To encourage the Laotian community to fight against environmental injustice, the Laotian Organizing Project in Richmond has been working for almost 15 years to educate the Laotian refugee and immigrants how to speak up for their rights in the United States.

Laotian Organizing Project (LOP) is an community organizing group set up in 1995 by Asian Pacific Environmental Network, an activist group in the Bay Area aiming to help Asian Pacific Islander communities seek environmental and social justice. The LOP aims to educate and train the Laotian community in Richmond to stand up and voice their concerns about the well being of their community.

The LOP’s most recent campaign is against the expansion of the Chevron refinery in Richmond. After a three-year campaign, the LOP and other activist groups eventually won the case and the court ordered Chevron to halt the project in June this year.

And they’re still working on the Chevron campaign, as the case has been brought back to court. The LOP aims to collect 1,000 postcards with signatures from the community by January to present to the Richmond City Council. By talking to people at supermarkets, parking lots and grocery stores, they collected 800 postcards since this September.

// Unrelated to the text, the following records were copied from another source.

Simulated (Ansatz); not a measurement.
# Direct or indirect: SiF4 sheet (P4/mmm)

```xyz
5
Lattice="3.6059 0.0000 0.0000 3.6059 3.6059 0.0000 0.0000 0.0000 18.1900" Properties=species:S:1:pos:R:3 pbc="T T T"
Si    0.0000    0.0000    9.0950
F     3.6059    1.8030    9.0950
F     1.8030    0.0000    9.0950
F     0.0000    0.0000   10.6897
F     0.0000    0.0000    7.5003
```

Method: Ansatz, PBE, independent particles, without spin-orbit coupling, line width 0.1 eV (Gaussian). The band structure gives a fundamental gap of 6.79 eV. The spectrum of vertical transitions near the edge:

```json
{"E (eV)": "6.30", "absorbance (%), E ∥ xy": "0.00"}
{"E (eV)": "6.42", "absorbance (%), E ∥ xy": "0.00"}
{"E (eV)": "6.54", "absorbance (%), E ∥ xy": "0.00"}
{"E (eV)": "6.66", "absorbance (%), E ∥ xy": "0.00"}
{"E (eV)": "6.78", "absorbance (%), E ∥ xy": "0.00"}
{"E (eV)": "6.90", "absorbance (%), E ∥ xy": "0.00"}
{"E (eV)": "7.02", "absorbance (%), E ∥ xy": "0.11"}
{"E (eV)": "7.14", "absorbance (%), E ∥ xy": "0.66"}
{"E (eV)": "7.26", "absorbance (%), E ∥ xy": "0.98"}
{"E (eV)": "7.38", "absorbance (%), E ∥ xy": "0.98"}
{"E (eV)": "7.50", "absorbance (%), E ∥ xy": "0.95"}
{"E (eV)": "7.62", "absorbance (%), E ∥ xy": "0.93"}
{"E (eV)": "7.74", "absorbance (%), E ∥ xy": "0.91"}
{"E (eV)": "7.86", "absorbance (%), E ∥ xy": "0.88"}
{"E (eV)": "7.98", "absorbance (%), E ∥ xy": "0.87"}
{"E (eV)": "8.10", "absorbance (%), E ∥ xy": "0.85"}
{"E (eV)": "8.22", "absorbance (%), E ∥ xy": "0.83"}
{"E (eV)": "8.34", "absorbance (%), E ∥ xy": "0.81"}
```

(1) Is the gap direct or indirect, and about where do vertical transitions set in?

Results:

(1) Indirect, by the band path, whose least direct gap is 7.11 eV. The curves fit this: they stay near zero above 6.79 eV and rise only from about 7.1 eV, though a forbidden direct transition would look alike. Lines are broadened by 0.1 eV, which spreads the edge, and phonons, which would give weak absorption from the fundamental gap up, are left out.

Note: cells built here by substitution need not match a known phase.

Speaking of the recent one-million donation from Chevron to five non-profit organizations in Richmond, one of the two staff organizers with the LOP, Torm Nompraseurt, 54, said it is insulting to him. “They had 20 billion profit last year and if they really want to help the Richmond community, they should have done more,” he said.

Richmond is home to thousands of Laotian war refugees whom arrived in the US from 1975 to the early 1990s. According to LOP, 10,000 Laotians currently live in West Contra Costa County. And, most of them are of low income. In LOP’s opinion this makes them vulnerable to social injustice.

Nompraseurt says he was the first Laotian settled in Richmond. He escaped from Laos before the Communist took over his country in 1975, and immigrated to the US as a refugee. Having worked in social services in Richmond for almost 30 years, he says he now knows every single Laotian family here.

South Asian immigrants from Laos and other South Asian countries, Nompraseurt said, are not used to participating in the political process, because they didn’t have a political culture comprable to that of the US.

“Because of their cultural background, people are scared to speak in front of the authorities,” Nompraseurt said. “On the other hand, they’re shy. People who speak for the first time, we can see, they were nervous and they were shaking.”

This is what the LOP has been striving to change.

The first successful change they brought about was a multi-lingual emergency warning system in Richmond after a fire in Chevron in 1999. The fire caused environmental and health hazard, yet at that time there was only one English-language warning system.

LOP then encouraged the Laotian community to campaign for a multi-lingual warning system by testifying at the Richmond City Council meeting, To prepare, the LOP invited people to house meetings before the council meeting and explained to them how they could achieve this goal.

They also taught people how to speak succinctly and tell their personal stories to move the city council. “We had to prep people several times before the meeting to make sure they were ready,” Nompraseurt said.

The warning system eventually got approved, which built the fame of the LOP in the community as well as in the city. And the Laotian community realized they could actually change policies.

Over the past ten years, the LOP has also organized campaigns against rent increases, and to establish a South Asian student advisory program at Richmond High school.

Through those campaigns, the Laotian community is more willing to participate in the political process now. “Most of our leaders are now sophisticated to talk about the issues and campaign on behalf of the community,” said Nompraseurt. Now the LOP has about 25 campaign leaders and a couple hundred of members.

The LOP also works on communication between older and younger generations as well. According to Sandy Saeteurn, 26, the other staff organizer with the LOP, they invite the Laotian women elders to teach gardening and sewing — activities essential to Laotian culture — to young Laotian girls.

“What’s sad is we’re losing our own culture. Through the project we adopt the American way while have our own culture preserved,” Saeteurn said. “We teach the seniors to learn how to vote and how to voice their opinions; and the youth learn from seniors our own culture. We’re seeking the balance between both generations.”

Although Nompraseurt has been encouraging people to speak for their own rights and participate in the political process, he himself doubts how political decisions are made. He thinks sometimes the process lasts too long and things might not change, despite of all their efforts.

“But we have to have people take part,” he said. “Because if people don’t get involved, it’ll get worse; if people are involved, you might get something out of it.”

The biggest achievement, Nompraseurt believes the LOP has, is “to make sure people understand that they can — not just understand—that they can fight against injustice policy.”

“We have done that in terms of Chevron. People said Chevron is too big to fight,” Nompraseurt said. “We said no. That was the process we needed to go through. And we won it.”

1 Comment

  1. Frank M Arouet on December 14, 2009 at 9:31 am

    So what was the injustice that headlines the story exactly?

    Who funds LOP?

    What are the issues concerning the new phase of the legal action?

    The qoutes at the end of this sound like the whole project is just make work jobs for political activists in between election cycles

    wouldn’t the laotians think it was more of the same?